Question a)
Let $n$ $\ge $ $2$ be the number of students who are writing an exam. Each of these students has a uniformly random birthday, which is independent of the birthdays of the other students. We ignore leap years; thus, the year has $365$ days. Define the event:
A = "at least two students have their birthday on December 1"
What is $Pr(A)$ in terms of n.
Attempt:
I am tempted to use the binomial distribution for this to get:
$n\choose{2}$ $.$ $(\frac{1}{356}$)$^{2}$ $.$ $(\frac{364}{365})$$^{n-2}$
However, if I use n=2, I am getting the $Pr(A)$ to be $2.24$ $ * $10$^{-5}$
If I attempt $1-Pr(A)$ = $1 - $ $n\choose{2}$ $.$ $(\frac{1}{356}$)$^{2}$ $.$ $(\frac{364}{365})$$^{n-2}$ = $0.999978$ which just doesn't seem feasible for this case.
Don't think these are the right though.
Question b)
Let $X$ $=$ $(1,2,3,...100$). We choose a uniformly random subset $Y$ of $X$ having size $17$. Define the event:
A = "$4$ $\varepsilon$ $Y$ or $7$ $\varepsilon$ $Y$"
What is $Pr(A)$?.
Answer: $0.285050$
Attempt:
In this I determined the sample space to be $|S|$ = $100\choose7$
For $|A|$ / $|S|$ = {$100\choose1$ + $100\choose1$ - $100\choose2$} / {$100\choose7$}
Not getting the right answer. My thinking is you have to choose 1 element from 100 or again choose 1 element from 100 and using inclusion/exclusion you subtract the case both were chosen.
Question c)
Consider a uniformly random permutation of the set $(1,2,3,...77$). Define the event:
A = "In the permutation, both $8$ and $4$ are to the left of $3$"
What is $Pr(A)$?.
Answer: $\frac{1}{3}$
I am surprised I got this one wrong!
$|S| = 77!$ (total permutations fo the set is our sample size)
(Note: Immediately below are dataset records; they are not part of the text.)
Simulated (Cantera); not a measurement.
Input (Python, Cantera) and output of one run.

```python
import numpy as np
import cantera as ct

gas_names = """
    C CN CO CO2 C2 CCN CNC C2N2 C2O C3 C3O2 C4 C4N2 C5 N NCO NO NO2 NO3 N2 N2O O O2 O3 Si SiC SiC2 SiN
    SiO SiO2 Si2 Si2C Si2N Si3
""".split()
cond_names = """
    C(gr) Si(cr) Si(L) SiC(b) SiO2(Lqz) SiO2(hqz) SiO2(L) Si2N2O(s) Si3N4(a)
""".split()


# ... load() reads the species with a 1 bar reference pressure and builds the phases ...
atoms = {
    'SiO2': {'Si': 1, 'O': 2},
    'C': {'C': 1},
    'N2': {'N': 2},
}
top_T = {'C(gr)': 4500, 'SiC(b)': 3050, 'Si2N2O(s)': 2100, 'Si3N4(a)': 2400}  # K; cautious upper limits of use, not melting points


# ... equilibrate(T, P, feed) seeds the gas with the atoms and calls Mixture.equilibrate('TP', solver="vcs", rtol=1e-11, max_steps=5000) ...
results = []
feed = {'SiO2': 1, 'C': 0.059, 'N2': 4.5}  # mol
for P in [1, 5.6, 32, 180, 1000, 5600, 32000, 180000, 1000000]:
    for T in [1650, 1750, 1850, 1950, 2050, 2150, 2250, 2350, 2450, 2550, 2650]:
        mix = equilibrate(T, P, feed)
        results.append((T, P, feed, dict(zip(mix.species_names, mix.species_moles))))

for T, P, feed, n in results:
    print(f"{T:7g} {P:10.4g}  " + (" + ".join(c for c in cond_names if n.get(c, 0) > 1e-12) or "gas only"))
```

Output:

|A| = $77\choose3$ $.$ $3$ $.$ $74!$ / $77!$ = $\frac{1}{2}$
From $77$ positions, must choose $3$ positions for $8$ ,$4$, and $3$. And the remaining $74$ positions can be arranged in $74!$ ways. Where did I go wrong for this?
(a) In your attempt, by using $(\frac{364}{365})^{n-2}$, you imply that nobody else except the 2 students you've chosen were born on 12/1. But the question states "at least two", so you'll have to consider when 3 or more students were born on 12/1.
(b) Use $1-$Pr(Neither 4 or 7 $\in Y$)
(c) 3 is always on the rightmost, so you only choose the order of 8 and 4.